Climate Change Forcing Many to Flee Honduras, Highlighting Need for Protection

Following an official visit to Honduras, UN Special Rapporteur on the promotion and protection of human rights in the context of climate change, Ian Fry, is sounding the alarm about how climate change impacts are pushing many people to leave the Central American country.

Fry found that communities are facing prolonged droughts, severe flooding events, and coastal erosion and inundation due to climate change. These impacts are “forcing people to leave their homes and seek more sustainable livelihoods” elsewhere in order to avoid starvation and a lack of safe drinking water. Industries that provided stable livelihoods just a few years ago are now being swallowed by rising seas, creating “‘ghost communities with only old people left’”. In one Dry Corridor community the Special Rapporteur visited, drought has forced 80% of residents to leave Honduras, given how limited livelihood options are elsewhere in the country. 

Recognizing that Honduras is still dealing with the impacts of twin hurricanes - Eta and Iota -  that pummeled the region in late 2020, Fry called upon both the Honduran government and the international community to significantly step up efforts to both protect impacted communities and address the climate crisis. 

Over the past few years, Climate Refugees reporting has highlighted the particularly acute  needs amongst marginalized groups, such as minority, Indigenous, and Garifuna communities who have long contended with land grabbing, environmental injustice, and violence, issues our Executive Director raised in an article for the Council on Strategic Risks in 2021, and which Fry noted in the case of the Afro-Indigenous Garifuna people in Honduras. According to Fry, some 150 Garifuna have been killed since 2018.

Echoing his report on displacement across international borders from earlier this year - for which Climate Refugees provided inputs - Fry highlighted the importance of protecting those who are forced to flee Honduras due to climate change. Among other strategies, he calls for the Honduran government to work with its neighbors on protection, such as expanding the Cartagena Declaration to include such displaced persons, and to consider supporting a new protocol to the 1951 Refugee Convention that would explicitly protect those displaced internationally by climate change.

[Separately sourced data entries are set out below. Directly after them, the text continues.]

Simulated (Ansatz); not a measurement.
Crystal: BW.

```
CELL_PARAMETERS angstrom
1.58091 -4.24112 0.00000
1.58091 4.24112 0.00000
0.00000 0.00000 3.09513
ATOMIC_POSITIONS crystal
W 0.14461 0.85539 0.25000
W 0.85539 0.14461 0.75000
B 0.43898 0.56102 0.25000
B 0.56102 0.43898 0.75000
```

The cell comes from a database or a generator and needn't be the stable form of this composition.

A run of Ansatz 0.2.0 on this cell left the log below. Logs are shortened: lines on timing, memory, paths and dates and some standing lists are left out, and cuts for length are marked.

“We must ensure that people displaced across international borders due to climate change are ensured the same rights as those afforded to refugees”
— Ian Fry, UN Special Rapporteur on the promotion and protection of human rights in the context of climate change

Fry’s visit to Honduras coincided with Honduran President Xiomara Castro De Zelaya’s visit to the US southern border, where she met with Secretary of Homeland Security Alejandro Mayorkas and other officials. During her visit, which was primarily about the issues faced by Honduran detainees, Castro De Zelaya also took the opportunity to request that the US government extend Temporary Protective Status (TPS) to include Hondurans affected by Eta and Iota.

The TPS designation, established by Congress in 1990, allows migrants from countries considered unsafe to live and work in the US temporarily. Honduras has been on the TPS list since 1998, when Hurricane Mitch devastated the region, but only Hondurans residing in the US at the time of designation are currently eligible. President Castro De Zelaya’s request would allow a greater number of Hondurans to seek protective status in the US. It remains to be seen whether the US government will agree to such an expansion, though it did recently expand TPS protection for Venezuelans and Afghans.

While TPS is a valuable tool to protect those fleeing unsafe conditions, particularly because country designations (and extensions) do not require Congressional approval, it does not provide permanent status or a pathway to citizenship.

And so while the US should absolutely use TPS wherever such protection needs exist, it cannot be a substitute for long-term, permanent, and transformative change, including in how the US deals with Central American migration overall. As we and our partners outlined in a 2020 policy report, addressing the root causes of migration from the region is key, but the dominant US strategy has long been one of unhelpful and ineffective deterrence and responsibility-shifting.

If we are to truly protect those displaced by climate change, we will need to utilize all tools in the toolbox. Strategies like TPS are a good short-term solution, but countries of origin, transit, and destination must all be part of a comprehensive and cooperative effort to ensure that every displaced person has access to protection. Such a shift cannot wait, with the climate crisis pushing more households and even entire communities to the brink.